Data access using storage handlers
To execute Pig programs directly on data that is stored in Cassandra, use one of the DataStax Enterprise storage handlers.
The DataStax Enterprise Pig driver uses the Cassandra File System (CFS) instead of the Hadoop distributed file system (HDFS). Apache Cassandra, on the other hand, includes a Pig driver that uses the Hadoop Distributed File System (HDFS).

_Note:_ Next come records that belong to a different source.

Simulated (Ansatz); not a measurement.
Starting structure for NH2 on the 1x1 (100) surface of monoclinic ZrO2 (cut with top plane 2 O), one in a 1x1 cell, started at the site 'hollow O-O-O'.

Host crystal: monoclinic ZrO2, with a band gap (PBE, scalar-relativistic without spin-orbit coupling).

To execute Pig programs directly on data stored in Cassandra, you use one of the DataStax Enterprise storage handlers:
Table Format | Storage Handler | URL | Description |
---|---|---|---|
CQL | CqlNativeStorage() | cql:// | Use with DataStax Enterprise 4.7. |
CQL | CqlStorage() | cql:// | Deprecated. |
storage engine | CassandraStorage() | cassandra:// | Use with Cassandra tables in the storage engine (CLI/Thrift) format. |
The CqlStorage handler is deprecated and will be removed in a future Cassandra release. Use the CqlNativeStorage handler and the cql:// url for new pig applications. DataStax recommends migrating all tables to CqlNativeStorage as soon as possible in preparation for the removal of the CqlStorage handler.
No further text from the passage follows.